Magritte: Sounds good to me!
Loki: A bit of a pipe dream, though, wouldn’t you say?
Halcyon (keeping a straight face): This is not a dream.

Ostensibly, our goal is to implement an unparsing function (traditionally called show) of type 'a -> string. For each given value, printing the resulting string should yield the representation of an OCaml expression such that evaluating this expression yields the given value. So in short, we want to map a value to the representation of a value.

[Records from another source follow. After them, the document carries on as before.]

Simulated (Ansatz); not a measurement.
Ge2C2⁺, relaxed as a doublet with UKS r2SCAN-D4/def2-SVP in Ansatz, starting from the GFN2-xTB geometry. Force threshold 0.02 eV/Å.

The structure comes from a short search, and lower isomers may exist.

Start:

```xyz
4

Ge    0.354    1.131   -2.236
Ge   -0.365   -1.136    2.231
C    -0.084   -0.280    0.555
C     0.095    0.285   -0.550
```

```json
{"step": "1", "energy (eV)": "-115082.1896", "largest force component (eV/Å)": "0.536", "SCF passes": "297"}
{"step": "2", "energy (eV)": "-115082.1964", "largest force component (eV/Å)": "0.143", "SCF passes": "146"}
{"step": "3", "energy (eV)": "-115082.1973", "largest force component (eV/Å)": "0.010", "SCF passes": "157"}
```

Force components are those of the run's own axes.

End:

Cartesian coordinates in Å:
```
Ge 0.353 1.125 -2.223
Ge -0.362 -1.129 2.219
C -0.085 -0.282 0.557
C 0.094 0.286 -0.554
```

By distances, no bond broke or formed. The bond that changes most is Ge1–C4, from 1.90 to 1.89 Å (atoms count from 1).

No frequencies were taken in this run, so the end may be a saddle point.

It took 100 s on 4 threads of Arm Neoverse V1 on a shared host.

In actuality, for an OCaml function to have a polymorphic type, it must not touch its argument in a type-specific way, so the goal of implementing show in OCaml is unreachable.

What we can do, however, is to implement a family of type-indexed unparsing functions that map OCaml values to strings. Let us first define them for values of ground type, and then for values that have a compound type, following the structure of types:

t ::= bool | char | string | int | t * t | ...

Unparsing Booleans

Let us implement an unparsing function for boolean values, of which there are only two. We should simply map true to the string "true" and false to the string "false":

let test_show_bool candidate =
  let b0 = (candidate true = "true")
  and b1 = (candidate false = "false")
  in b0 && b1;;

let show_bool b =
 (* show_bool : bool -> string *)
  if b
  then "true"
  else "false";;

This implementation passes the unit test:

# test_show_bool show_bool;;
- : bool = true
#

And our goal is reached:

# Printf.printf "%s\n" (show_bool true);;
true
- : unit = ()
# Printf.printf "%s\n" (show_bool false);;
false
- : unit = ()
#

Interlude about Booleans

Alfrothul: So far, so good.

Anton: Er... Yes?

Alfrothul: I mean that show_bool is equivalent to using Printf.sprintf.

Anton: What’s that now?

Alfrothul: Look:

let show_bool_using_sprintf b =
  Printf.sprintf "%B" b;;

Anton: I see. This implementation certainly passes the unit test:

# test_show_bool show_bool_using_sprintf;;
- : bool = true
#

Unparsing characters

Let us implement an unparsing function for characters. A character is written in OCaml as a single quote, followed by the actual character, followed by a single quote. So we should simply manufacture a string containing these 3 characters:

let test_show_char candidate =
  let b0 = (candidate 'a' = "'a'")
  and b1 = (candidate 'B' = "'B'")
  and b2 = (candidate '5' = "'5'")
  and b3 = (candidate ' ' = "' '")
  in b0 && b1 && b2 && b3;;

In practice, we can map the given character to the corresponding string of length 1 using String.make, and prefix and postfix this string with a single quote, using string concatenation:

let show_char c =
 (* show_char : char -> string *)
  "'" ^ String.make 1 c ^ "'";;

This implementation passes the unit test:

# test_show_char show_char;;
- : bool = true
#

And our goal is reached:

# Printf.printf "%s\n" (show_char 'x');;
'x'
- : unit = ()
#

Interlude about characters

Alfrothul: So far, so good too.

Anton: Right. We can do this too using Printf.sprintf:

let show_char_using_sprintf c =
  Printf.sprintf "'%c'" c;;

Alfrothul: This implementation passes the unit test too:

# test_show_char show_char_using_sprintf;;
- : bool = true
#

Pablito: What about the single-quote character?

Alfrothul: You mean '\''?

Anton: I don’t know, let’s try:

# show_char_using_sprintf '\'';;
- : string = "'''"
#

Darcy Lewis: That doesn’t seem right:

# Printf.printf "%s\n" (show_char_using_sprintf '\'');;
'''
- : unit = ()
#

Anton: Oops. OCaml won’t be able to read that.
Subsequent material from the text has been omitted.